Available sites = American River Basin, Central Ag Research Center, Senator Beck, farmers-creamers, Fairbanks, None, Fraser Experimental Forest, Boise River Basin, Little Cottonwood Canyon, East River, North Slope, Jemez River, Grand Mesa, Cameron Pass, Sagehen Creek, Mammoth Lakes, Niwot Ridge

More specific filtering options

Sometimes we need a bit more filtering to know more about what I can filter on. Questions like “What dates was the SMP used?” are a bit more complicated than “Give me all the dates for snowex”

The good news is, we have tool for that! from_unique_entries is your friend!

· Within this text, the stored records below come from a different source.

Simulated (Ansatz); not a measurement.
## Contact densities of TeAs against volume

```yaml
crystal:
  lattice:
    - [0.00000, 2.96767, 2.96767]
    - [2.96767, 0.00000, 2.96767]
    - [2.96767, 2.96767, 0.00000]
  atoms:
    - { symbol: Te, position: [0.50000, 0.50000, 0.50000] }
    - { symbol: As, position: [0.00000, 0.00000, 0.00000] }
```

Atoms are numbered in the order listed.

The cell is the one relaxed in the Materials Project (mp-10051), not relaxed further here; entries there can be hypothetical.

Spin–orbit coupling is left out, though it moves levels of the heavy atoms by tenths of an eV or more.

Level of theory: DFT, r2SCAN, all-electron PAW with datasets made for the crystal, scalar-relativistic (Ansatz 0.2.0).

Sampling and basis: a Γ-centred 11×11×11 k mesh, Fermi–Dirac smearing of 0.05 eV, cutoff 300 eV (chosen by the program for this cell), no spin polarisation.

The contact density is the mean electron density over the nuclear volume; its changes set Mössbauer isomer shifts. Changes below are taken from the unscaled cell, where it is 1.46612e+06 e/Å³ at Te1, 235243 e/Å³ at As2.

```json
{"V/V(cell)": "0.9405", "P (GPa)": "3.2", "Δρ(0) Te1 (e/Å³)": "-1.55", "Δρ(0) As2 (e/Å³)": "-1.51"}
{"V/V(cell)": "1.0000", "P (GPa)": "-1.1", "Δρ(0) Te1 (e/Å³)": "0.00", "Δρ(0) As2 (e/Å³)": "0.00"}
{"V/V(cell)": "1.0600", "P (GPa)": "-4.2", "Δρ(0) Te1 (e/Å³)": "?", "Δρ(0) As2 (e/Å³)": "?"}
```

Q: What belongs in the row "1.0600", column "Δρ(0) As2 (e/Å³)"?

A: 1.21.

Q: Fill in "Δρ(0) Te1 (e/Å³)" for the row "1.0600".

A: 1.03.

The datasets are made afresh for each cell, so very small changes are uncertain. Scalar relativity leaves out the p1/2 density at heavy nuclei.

# import layer measurements
from snowexsql.api import LayerMeasurements

# Query dates where SMP was used
LayerMeasurements.from_unique_entries(['date'], instrument='snowmicropen')
[datetime.date(2020, 2, 4), datetime.date(2020, 2, 3), datetime.date(2020, 1, 30), datetime.date(2020, 2, 1), datetime.date(2020, 2, 6), datetime.date(2020, 1, 31), datetime.date(2020, 2, 12), datetime.date(2020, 2, 8), datetime.date(2020, 2, 5), datetime.date(2020, 1, 28), datetime.date(2020, 2, 11), datetime.date(2020, 2, 10), datetime.date(2020, 1, 29)]

Query Nuances

Limit size

To avoid accidental large queries, we have added some bumper rails. By default if you ask for more than 1000 records then an error will pop up unless you explicitly say you want more.

Try This: Do a large query. Run the code block below without the limit keyword argument (“kwarg”):

# Import PointMeasurements
from snowexsql.api import PointMeasurements

# Query db using a vague filter or on a huge dataset like GPR but remove the limit kwarg
df = PointMeasurements.from_filter(type='two_way_travel', limit=100)

# Show the dataframe
df

Loading...

We have added this on the db to allow you to explore without accidentally pulling the entire SnowEx universe down. If you know you want a large query (defined as > 1000) then use the limit = #### option in the from_filter or from_area function.

Warning - It is better to filter using other things besides the limit because the limit is not intelligent. It will simply limit the query by the order of entries that were submitted AND fits your filter. So if you encounter this then consider how to tighten up the filter.

List of Criteria

You can use lists in your requests too!

# Import layer measurements
from snowexsql.api import LayerMeasurements

# Grab all the data that used the one of these instruments (hint hint SSA)
ssa_instruments = ["IS3-SP-15-01US", "IRIS",  "IS3-SP-11-01F"]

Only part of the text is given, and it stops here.